The method and system disclosed herein, on the other hand, allows the pilot to enter a plurality of taxi route segments into the SCRATCHPAD entry field and display a taxiway navigation route with a single display line selection, thereby using a significantly less number of inputs. Referring to FIG. 4, an example illustration of the operation of system 100 is provided. System 100 running on processor 110 in this example is in the form of a software program used to display a taxiway navigation route on a conventional CDU 10. In step 120, a plurality of taxi route segment entries and a display line selection are received from CDU 10. The plurality of taxi route segments can be input into the entry field by several methods of entry, including but not limited to manual keypad entry, manual touch screen entry, verbal entry, datalink entry, and stored and recall entry. In addition, a delimiter may be manually or automatically input after each taxi route segment to signal that a discrete taxi route segment has been entered. The delimiters can be a space entry, a period, a dash, or other symbols, characters, or numbers. The system can also be adapted to recognize taxi route segments and automatically insert delimiters upon entry of the discrete taxi route segment. In step 130, the taxi route segments are assigned to separate display lines in the order in which the taxi route segments were received to form a taxiway navigation route. In step 140, the taxiway navigation route is displayed on CDU 10. One example of the operation of the system and method is described below in further detail with reference to FIGS. 5A and 5B.

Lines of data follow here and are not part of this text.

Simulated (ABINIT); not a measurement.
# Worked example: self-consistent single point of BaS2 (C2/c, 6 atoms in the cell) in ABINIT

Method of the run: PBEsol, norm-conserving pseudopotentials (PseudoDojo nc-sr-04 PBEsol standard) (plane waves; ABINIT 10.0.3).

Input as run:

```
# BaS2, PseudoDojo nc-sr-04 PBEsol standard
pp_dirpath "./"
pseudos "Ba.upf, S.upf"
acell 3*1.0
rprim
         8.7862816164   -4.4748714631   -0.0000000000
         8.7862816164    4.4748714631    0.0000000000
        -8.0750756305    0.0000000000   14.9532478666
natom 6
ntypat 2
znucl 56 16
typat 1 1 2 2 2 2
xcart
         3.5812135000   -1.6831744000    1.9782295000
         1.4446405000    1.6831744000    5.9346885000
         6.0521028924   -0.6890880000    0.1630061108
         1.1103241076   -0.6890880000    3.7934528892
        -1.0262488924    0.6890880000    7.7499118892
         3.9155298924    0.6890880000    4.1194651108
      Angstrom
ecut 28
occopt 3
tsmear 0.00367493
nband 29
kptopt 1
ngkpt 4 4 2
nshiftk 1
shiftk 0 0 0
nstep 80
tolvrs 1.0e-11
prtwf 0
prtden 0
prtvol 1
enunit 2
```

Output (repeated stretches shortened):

Referring to FIG. 5A, the pilot could: first, using the keypad, enter a first taxi route segment, which in this example is taxi route segment A6, followed by a second taxi route segment, B; a third taxi route segment, E, a fourth taxi route segment, P, and a fifth taxi route segment, P1. As each segment is keyed, it is displayed in the SCRATCHPAD entry field. Then, second, the pilot presses one of the display line select keys to select which display line the first taxi route segment is to be displayed. The system would then automatically assign the taxi route segments to separate display lines in the order in which the taxi route segments were entered. FIG. 5B shows where, if line select key 1R were selected, the system would assign and display the plurality of taxi route segments entered in FIG. 5A to separate display lines in the order the taxi route segments were entered.

Therefore, a pilot can enter a plurality of taxi route segments into the SCRATCHPAD entry field and assign and display the taxiway navigation route in nearly half of the inputs required with the conventional method. For example, to enter and display a taxiway navigation route of five taxi route segments using the conventional method, the pilot would have to make at least eleven inputs. Using the method disclosed herein, however, entering the same taxiway navigation route of five taxi route segments would only require seven inputs. In addition, the number of times the pilot must reach from the keyboard to a line select key and locate a specific line select key is reduced from five to only once. The reduction in number of inputs and number reaches from the keyboard to a line select key is significant. Pilot workload, time, and opportunity for error are all reduced. The net result is an increase in interface efficiency and accuracy.

In addition, referring to FIGS. 6A and 6B, the taxiway navigation route can be appended to the flight navigation route. FIG. 6A shows one example of a taxi-out navigation route where taxi route segments E, P, and P1 lead to runway 14L. The flight navigation route begins after runway 14L with Standard Instrument Departure XYZ (SID) and airway segment Vxxx to WAYPOINT1. FIG. 6B shows one example of a taxi-in navigation route where the flight navigation route is via airway Vzzz to WAYPOINT3 and the approach, via APPR TRANS to intercept ILS 14L, and via ILS 14L to runway 14L. The taxi-in navigation route begins after the flight navigation route ends with runway 14L leading to taxi route segments P1 and P. A missed approach route (not shown) may or may not be displayed. If a missed approach is displayed, the taxi route would be appended after the missed approach, and automatically appended to the landing runway when the missed approach is automatically cleared or deleted after landing. If the missed approach is executed and flown, the taxi route may or may not be cleared.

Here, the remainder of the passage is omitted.